Tuesday, April 15, 2008

The Gospel of Jimmah

According to Scroll Digest, an obscure biblical archeology monthly my doctor keeps in his waiting room, there’s lots of excitement about the discovery of still one more first-century gospel to compete with Matthew, Mark, Luke, and John.

Experts have dubbed it the Gospel of Jimmah.

Jimmah is the name of the narrative’s alternative Christ-figure. Unlike most Gospels, the document was also written by the character named Jimmah.

According to the Gospel of Jimmah, the true Messiah, rather than being a Nazarene carpenter, is a Georgia peanut farmer who, Moses-like, was elevated by an utter fluke to royal prominence as president of a major western democracy. But after four years in the seat of power Jimmah had to flee into the wilderness in disgrace, after many of the ungrateful countrymen he presumed to be ruler of spied him slaying what little was left of their national honor, and trying to hide it with sand.

Jimmah remained in the wilderness thirty years, all but forgotten, helping to build Habitat for Humanity houses, and occasionally making a self-directed sojourn into enemy nations to undermine the foreign policies of his successors.
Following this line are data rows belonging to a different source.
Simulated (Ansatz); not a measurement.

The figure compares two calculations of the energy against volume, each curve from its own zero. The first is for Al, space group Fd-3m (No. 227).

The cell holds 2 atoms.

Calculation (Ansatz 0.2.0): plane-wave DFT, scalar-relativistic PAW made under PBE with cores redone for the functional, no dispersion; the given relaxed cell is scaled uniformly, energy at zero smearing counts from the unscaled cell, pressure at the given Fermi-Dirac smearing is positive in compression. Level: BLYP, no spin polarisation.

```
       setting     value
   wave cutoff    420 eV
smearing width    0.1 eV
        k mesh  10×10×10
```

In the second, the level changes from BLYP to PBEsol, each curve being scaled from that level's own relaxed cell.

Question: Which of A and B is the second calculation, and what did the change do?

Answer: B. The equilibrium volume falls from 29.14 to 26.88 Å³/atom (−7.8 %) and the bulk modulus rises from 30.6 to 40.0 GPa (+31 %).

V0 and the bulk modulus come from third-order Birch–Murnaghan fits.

Then, he heard God’s voice speaking to him from two burning towers. Jimmah resumed his mission to free the whole world by bringing his message of peace--the central theme of which was that Jimmah had been right all along. His ministry consisted primarily of roaming from town to town explaining how, when he was in office, his views were the most enlightened, and his actions the wisest. Multitudes and whole villages fled at the sight of him.

Similar to the other Gospels, this one has a temptation story. In it, when Satan comes to Jimmah to tempt him in the wilderness, he offers to give him all the glory he was robbed of during his one term in office in exchange for every last shred of his integrity. Jimmah immediately accepts.

The Gospel of Jimmah also has a wedding story, except in Jimmah when the host runs out of wine, Jimmah denounces the man for his alleged human rights failings, refuses him any assistance, and grins idiotically as the entire wedding party is taken captive and enslaved by a tribe of wicked Persians.

Experts say the Gospel of Jimmah has stylistic similarities to the other Gospels, but lacks practically every trait of the historical Christian documents.

Jimmah’s Messianic figure, for example, lacked humility, wise sayings, and a following. Nor could Jimmah work signs, wonders, or miracles. In fact, where the traditional Gospels often describe healings of the blind and the raising of the dead, the Jimmah narrative describes nothing so inspiring.

Instead, Jimmah describes how the crowds often were murmuring amongst themselves that the Farmer from Plains not only lacked miraculous powers, but did such a lousy job helping the poor and sick through ordinary means that he left them much worse off than before he came along. And yet, to the utter astonishment of Jimmah’s contemporaries, he continued to return to the Temple day after day expecting everyone to be entranced by his wild revisionism and insipid views on improving the human condition!

As one leader of the time was quoted in the Gospel of Jimmah: “Who could have imagined such a man!”

Biblical archeologist Professor Raymond Tittle says he’s puzzled at finding so little of religious value in the Gospel of Jimmah. He finds, at best, only a single supernatural doctrine in the whole ancient text, namely, an implicit teaching that, in one historical figure--Jimmah--there subsisted miraculously both a mortal human nature, and an impermeable smugness of a scale and scope theologians calculate could not be contained in an entity any smaller than the largest and most irritating Deity.

“It is unimaginable,” said Dr. Tittle, “that any sect embracing such a gospel could have survived for very long. I can’t think of any group of persons who would find Jimmah’s character something to be emulated, let alone admired.”

Unlike the historical Gospels, explained Tittle, the Gospel of Jimmah could never be the basis for any community of love, courage, mutual respect, and service to humanity, because “it emphasizes only self-loathing, dishonor, and self-delusion on an epic scale. It’s almost as if it were written by their enemies. Maybe that’s why we discovered it hidden where we did.”

Professor Tittle explained that the Gospel of Jimmah was unearthed accidentally, in Gaza, jammed into the bottom of what was the first century equivalent of a public toilet.

Jimmy Carter lays a wreath in honor of terrorist Yassir Arafat.


janice said...

Hasn't he caused enough damage to this country?

Jimmah needs to go back to growing peanuts, building houses, handling snakes and drinking strychnine like his grandpa did.

Michael said...

OK, now that I've stopped laughing, this post and your previous one are absolutely great.

I'd never wish debilitating demntia on anyone, but I sure think that the wrong form Pres got it....

T.R. Clancy said...

Thanks, folks. Michael, great to hear from you again.